2002-07-04 07:06:53

by Adam J. Richter

[permalink] [raw]
Subject: __ex_table vs. init sections bug in most architectures

It looks like all architectures except {sparc,ppc}{,64} rely on
the __ex_table section already being sorted by the address of the
instruction that caused the memory access violation that is to be fixed
up. However, __ex_table will not be constructed in sorted order if it
includes any references made from an __init or __exit routine, because
these routines are loaded into the kernel image after all of the other
routines, rather than being loaded in the order in which they appear in
each source file.

This problem could cause the binary search of __ex_table in
search_one_table in arch/*/mm/extable.c to fail, even when search
for entries that are not in an __init or __exit routine.

I wrote a small kernel module to test for this problem on
x86, and verified that it did not occur on the linux-2.5.24 kernel
that I tested, but that kernel was compiled only with romfs, ramfs
and binfmt_elf compiled in. Everything else was a module, and modules
currently ignore __init and __exit, so will not manifest the problem.

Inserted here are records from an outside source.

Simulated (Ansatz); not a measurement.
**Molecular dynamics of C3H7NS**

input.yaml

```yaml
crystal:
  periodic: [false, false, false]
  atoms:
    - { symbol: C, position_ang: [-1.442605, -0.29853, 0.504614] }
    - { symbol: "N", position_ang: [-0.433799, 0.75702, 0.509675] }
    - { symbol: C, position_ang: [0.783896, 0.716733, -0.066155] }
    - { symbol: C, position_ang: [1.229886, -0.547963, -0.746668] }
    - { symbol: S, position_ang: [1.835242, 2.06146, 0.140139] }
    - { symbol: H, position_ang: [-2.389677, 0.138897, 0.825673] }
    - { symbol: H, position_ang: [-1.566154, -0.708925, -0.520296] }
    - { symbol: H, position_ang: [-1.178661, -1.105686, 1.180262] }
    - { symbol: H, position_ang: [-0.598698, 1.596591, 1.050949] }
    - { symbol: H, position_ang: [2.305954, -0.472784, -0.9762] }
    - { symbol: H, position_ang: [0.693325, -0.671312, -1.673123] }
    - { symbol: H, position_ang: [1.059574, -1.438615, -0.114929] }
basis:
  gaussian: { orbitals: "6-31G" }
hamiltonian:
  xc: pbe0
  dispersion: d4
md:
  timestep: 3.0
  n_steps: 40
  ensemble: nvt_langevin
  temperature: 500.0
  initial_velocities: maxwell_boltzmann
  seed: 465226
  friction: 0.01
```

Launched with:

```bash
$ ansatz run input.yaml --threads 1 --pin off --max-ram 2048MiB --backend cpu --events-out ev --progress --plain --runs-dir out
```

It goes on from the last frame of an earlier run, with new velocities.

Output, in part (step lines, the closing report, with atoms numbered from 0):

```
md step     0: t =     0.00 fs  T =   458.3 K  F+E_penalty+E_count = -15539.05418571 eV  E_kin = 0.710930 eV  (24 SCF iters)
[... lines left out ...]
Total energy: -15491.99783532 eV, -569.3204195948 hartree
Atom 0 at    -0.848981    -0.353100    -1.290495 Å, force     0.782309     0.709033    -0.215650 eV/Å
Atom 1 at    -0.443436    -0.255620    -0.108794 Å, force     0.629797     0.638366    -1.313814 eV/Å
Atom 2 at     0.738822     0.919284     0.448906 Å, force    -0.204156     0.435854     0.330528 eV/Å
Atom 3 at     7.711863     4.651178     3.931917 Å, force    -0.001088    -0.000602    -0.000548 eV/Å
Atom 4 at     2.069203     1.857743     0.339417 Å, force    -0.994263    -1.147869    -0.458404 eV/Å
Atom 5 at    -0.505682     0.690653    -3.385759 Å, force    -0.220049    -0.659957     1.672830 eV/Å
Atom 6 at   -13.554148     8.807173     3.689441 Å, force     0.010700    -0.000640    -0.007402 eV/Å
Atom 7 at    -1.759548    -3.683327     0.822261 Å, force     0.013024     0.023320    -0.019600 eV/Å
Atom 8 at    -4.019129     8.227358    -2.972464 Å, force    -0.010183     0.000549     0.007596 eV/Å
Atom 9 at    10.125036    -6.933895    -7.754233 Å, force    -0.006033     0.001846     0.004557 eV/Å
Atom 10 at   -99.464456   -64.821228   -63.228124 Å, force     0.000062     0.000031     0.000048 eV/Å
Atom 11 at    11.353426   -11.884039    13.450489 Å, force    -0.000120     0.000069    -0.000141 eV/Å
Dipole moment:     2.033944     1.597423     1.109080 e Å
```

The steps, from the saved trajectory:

However, I was able to verify that putting a __copy_from_user in
an __init routine in file compiled into the core kernel did indeed
produce a misordered __ex_table. In practice, __ex_table on x86
might not be used for anything that __init or __exit routines do, but
__ex_table seems to be used for a lot more on mips, s390 and x86-64.

We probably should not rely on the compiler emitting
the subroutines and lines within subroutines in the order in
which they are written, as there are plenty of optimiation reasons
a compiler might have for reordering them. So, I think that
a correct solution would be to sort the kernel's __ex_table at
boot time, as is one on ppc{,64}, and also at module load time,
which is not currently done by any architecture. One refinement of this
approach would be have some bfd tool sort __ex_table in vmlinux
when the kernel is linked, and to do something similar for
modules, to keep the sort out of the kernel and save a few
microseconds of run time.

sparc{,64} is immune to this problem only because it does
a linear search of each __ex_table rather than a binary search.

I have attached my test module below, in caes anyone wants
to check their kerenls for this problem. It should compile for
all architectuers other than alpha (replace start->insn with
start->addr for alpha).

Adam J. Richter __ ______________ 575 Oroville Road
[email protected] \ / Milpitas, California 95035
+1 408 309-6081 | g g d r a s i l United States of America
"Free Software For The Rest Of Us."

#include <linux/module.h>
#include <linux/init.h>
#include <linux/errno.h>
#include <asm/uaccess.h>
#include <asm/spinlock.h>


static void
check_one_table(const char *name,
const struct exception_table_entry *start,
const struct exception_table_entry *end) {
printk ("AJR check_one_table(%s, %p, %p) called.\n", name, start, end);
if (start == end)
return;
start++;
while (start != end) {
if ((start-1)->insn > start->insn) {
printk ("%s: 0x%x > 0x%x.\n", name,
(start-1)->insn, (start->insn));
}
start++;
}

}


/* Copied from linux-2.5.24/arch/i386/mm/extable.c, which has no
authorship or copyright statement on it. */
int check_tables(void)
{
unsigned long flags;
struct exception_table_entry *ent;
struct module *mp;

for (mp = THIS_MODULE; mp != NULL; mp = mp->next) {
if (mp->ex_table_start == NULL || !(mp->flags&(MOD_RUNNING|MOD_INITIALIZING)))
continue;
check_one_table(mp->name, mp->ex_table_start,mp->ex_table_end);
}
return -ENOMEM;
}

module_init(check_tables);


2002-07-04 07:53:19

by Keith Owens

[permalink] [raw]
Subject: Re: __ex_table vs. init sections bug in most architectures

On Thu, 4 Jul 2002 00:09:17 -0700,
"Adam J. Richter" <[email protected]> wrote:
> It looks like all architectures except {sparc,ppc}{,64} rely on
>the __ex_table section already being sorted by the address of the
>instruction that caused the memory access violation that is to be fixed
>up. However, __ex_table will not be constructed in sorted order if it
>includes any references made from an __init or __exit routine, because
>these routines are loaded into the kernel image after all of the other
>routines, rather than being loaded in the order in which they appear in
>each source file.

http://marc.theaimsgroup.com/?l=linux-kernel&m=101912337804026&w=2 and
the following thread. I was going to recode using the ppc insert sort
but got sidetracked.

>One refinement of this
>approach would be have some bfd tool sort __ex_table in vmlinux
>when the kernel is linked, and to do something similar for
>modules, to keep the sort out of the kernel and save a few
>microseconds of run time.

That either requires bfd devel to build the kernel (no chance) or a
program that can cope with cross compilation, including different word
sizes and endianness between the build and target machines. It is
easier and safer to do the sort at boot time then discard the code.